There have been news of better compression algorithms and tools every couple of years. I haven’t followed that closely, but when I needed to compress large but easy-to-compress files at work I wanted to find out.
The data I had and used for this test is a ~400MB SQL dump. It’s not a standard corpus and I’m not going to share it so this is going to be unscientific and hand-wavey. But hey, this is a quick blog post. What do you expect? Anyway, the data is real and useful and I probably want to compress similar data in the future. So the results are meaningful, at least to me.
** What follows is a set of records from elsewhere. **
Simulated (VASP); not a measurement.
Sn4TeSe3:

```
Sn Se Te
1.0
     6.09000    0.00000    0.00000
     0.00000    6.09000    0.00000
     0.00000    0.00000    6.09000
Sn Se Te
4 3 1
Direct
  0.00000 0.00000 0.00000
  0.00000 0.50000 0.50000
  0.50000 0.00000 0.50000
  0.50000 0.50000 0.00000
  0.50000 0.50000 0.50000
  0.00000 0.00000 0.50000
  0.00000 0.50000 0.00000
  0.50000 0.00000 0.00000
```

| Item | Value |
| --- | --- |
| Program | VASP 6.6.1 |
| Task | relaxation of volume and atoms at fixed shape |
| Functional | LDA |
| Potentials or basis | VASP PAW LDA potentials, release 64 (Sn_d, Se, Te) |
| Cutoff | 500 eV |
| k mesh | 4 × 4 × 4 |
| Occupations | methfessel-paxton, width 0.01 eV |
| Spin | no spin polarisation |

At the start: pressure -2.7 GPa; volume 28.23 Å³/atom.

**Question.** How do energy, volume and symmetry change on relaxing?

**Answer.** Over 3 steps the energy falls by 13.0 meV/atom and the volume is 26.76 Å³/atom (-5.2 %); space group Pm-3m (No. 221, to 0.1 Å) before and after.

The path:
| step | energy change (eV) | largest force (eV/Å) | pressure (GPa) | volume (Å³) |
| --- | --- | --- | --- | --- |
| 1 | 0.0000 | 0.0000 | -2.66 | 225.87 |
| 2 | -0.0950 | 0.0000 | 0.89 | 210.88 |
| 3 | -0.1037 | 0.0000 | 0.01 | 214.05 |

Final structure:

Now, I don’t need the absolute best compression tool in practice. I just want something reasonably good (ie. produces small files in a short time). Actually more importantly I need to know what tool to use and how to use it. I’m not going to analyze a table published in a journal and read a manpage when I have a file to compress. Therefore, I’m asking perhaps the most naive file compression research question possible:
Which compression program gives the best tradeoff of compression rate and time, when used with no command-line options?
Did you notice I have one objective requirement in this highly subjective test? I really can’t be bothered to remember which tools I want to use
-9 with, etc. So I’m only comparing the default options. Even that turned out to be a lot of work when I realized how many relevant compressors exist these days. I still left some out and probably missed some.
One more thing to note is that I live in real time so that’s what matters to me. This gives parallel implementations a huge edge. I still included the single-threaded versions in the benchmark, and CPU time for parallel implementations, if someone is interested.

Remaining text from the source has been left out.